Target specific back-end cleanups

Old back ends often still show the state and recommended practice from the time when they were first committed. Some of these practices are now deemed obsolete, but cleaning up old back ends unfortunately does not happen often enough. As a result back ends may suffer from bit rot, and the progress of GCC may get slumped when it is desirable that some old back end remains in a working state, while nobody is willing or capable (this happens for old targets!) to bring the back end up to date with current recommended practices. A good example of such a back end is the m68k backend, but there are others.

Below is a list of specific cleanup projects to resync old backends with the currently preferred style of coding backends. There is also information on which back ends require these cleanups.

Convert text peepholes to RTL peepholes.

GCC has two forms of peephole optimization: the old style that edited the text assembly output as it was being generated, and the new style that transforms RTL to RTL. The new form is conceptually cleaner, allows the second scheduling pass to schedule the peepholes, and requires less gunk in the implementation.

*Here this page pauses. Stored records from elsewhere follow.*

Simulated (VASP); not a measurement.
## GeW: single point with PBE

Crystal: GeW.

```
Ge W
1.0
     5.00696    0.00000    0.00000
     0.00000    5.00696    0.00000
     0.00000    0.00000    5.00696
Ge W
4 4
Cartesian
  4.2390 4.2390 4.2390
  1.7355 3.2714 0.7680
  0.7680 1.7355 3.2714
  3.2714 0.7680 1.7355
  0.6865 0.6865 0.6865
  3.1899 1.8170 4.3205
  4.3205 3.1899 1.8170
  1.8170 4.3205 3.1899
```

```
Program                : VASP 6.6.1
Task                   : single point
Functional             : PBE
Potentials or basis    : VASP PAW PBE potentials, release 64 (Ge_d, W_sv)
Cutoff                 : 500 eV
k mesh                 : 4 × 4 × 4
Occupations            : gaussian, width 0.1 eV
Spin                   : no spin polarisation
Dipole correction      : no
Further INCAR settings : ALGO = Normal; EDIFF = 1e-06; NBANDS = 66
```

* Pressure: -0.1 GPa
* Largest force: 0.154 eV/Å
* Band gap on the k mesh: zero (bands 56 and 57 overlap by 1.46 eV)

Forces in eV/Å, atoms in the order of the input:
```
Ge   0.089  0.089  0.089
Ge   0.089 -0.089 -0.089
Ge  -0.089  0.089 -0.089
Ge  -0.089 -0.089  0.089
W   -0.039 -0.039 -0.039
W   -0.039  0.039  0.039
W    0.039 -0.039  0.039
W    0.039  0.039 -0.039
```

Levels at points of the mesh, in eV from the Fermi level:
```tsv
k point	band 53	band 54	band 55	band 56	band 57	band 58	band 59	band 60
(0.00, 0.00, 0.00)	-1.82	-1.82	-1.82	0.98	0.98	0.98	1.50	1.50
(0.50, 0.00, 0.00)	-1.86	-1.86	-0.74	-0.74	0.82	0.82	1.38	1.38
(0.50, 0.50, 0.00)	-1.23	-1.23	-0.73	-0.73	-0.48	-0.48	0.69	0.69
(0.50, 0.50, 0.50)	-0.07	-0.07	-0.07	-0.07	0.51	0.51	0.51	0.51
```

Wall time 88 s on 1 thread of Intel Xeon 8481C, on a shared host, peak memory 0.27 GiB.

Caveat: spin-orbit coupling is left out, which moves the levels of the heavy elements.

Convert text prologues/epilogues to RTL prologues/epilogues.

The same as above, it involves defining special patterns to emit the function prologue and epilogue, instead of using the target macros TARGET_ASM_FUNCTION_PROLOGUE and TARGET_ASM_FUNCTION_EPILOGUE

Convert back-ends to use define_constants

Find magic numbers in .md files and make them use define_constants instead. =define_constants= is not used in a few targets. It is most useful for things like fixed register numbers. Constants defined with it are also visible to C code via the insn-codes.h header.

Convert md files that use CC0 so they don't anymore.

This is hard, but would be a great improvement to the compiler if it were done for all existing targets. The basic idea is that

 (insn ### {cmpsi} (set (cc0) (compare (reg:SI A) (reg:SI B))))
 (insn ### {bgt} (set (pc) (if_then_else
                      (gt (cc0) (const_int 0))
                      (label_ref 23)
                      (pc)))

becomes

 (insn ### {bsicc} (set (pc) (if_then_else
                        (gt:SI (reg:SI A) (reg:SI B))
                        (label_ref 23)
                        (bc)))

Unfortunately, the technique is very poorly documented and may need extending to other conditional operations (setcc, movcc) as well. The cbranch pattern may be your friend.

Some more thoughts on what is involved and how cc0 could be attacked less aggressively: To completely eliminate cc0 compare and branch insns must be merged. Which leads to wanting operate-and-compare-and-branch type instructions. Which may mean branch instructions with output reloads: which means reload changes. Do not go there; it cannot be done by mortals. However, if you have a load-store architecture, there may well be instructions that can store values without affecting the condition codes; with care it may be possible to construct operand-and-cbranch patterns that can handle their own output reloads directly. This has been done in the Thumb port of the ARM backend: see the movsi_cbranchsi4 andsi3_cbranch and bicsi3_cbranch patterns in [gccsource:config/arm/arm.md] for examples. The trick used in this case is to ensure that prior to starting the reload pass, the predicates for the output operands only accept registers (this is relaxed after reload starts to ensure that the patterns continue to match); the constraints for the patterns are also configured so that the register allocator will not see that memory is a possible target either. This is then sufficient to ensure that only spilled registers will need the memory alternatives and these have simple enough memory addresses that they can be handled by input reloads alone.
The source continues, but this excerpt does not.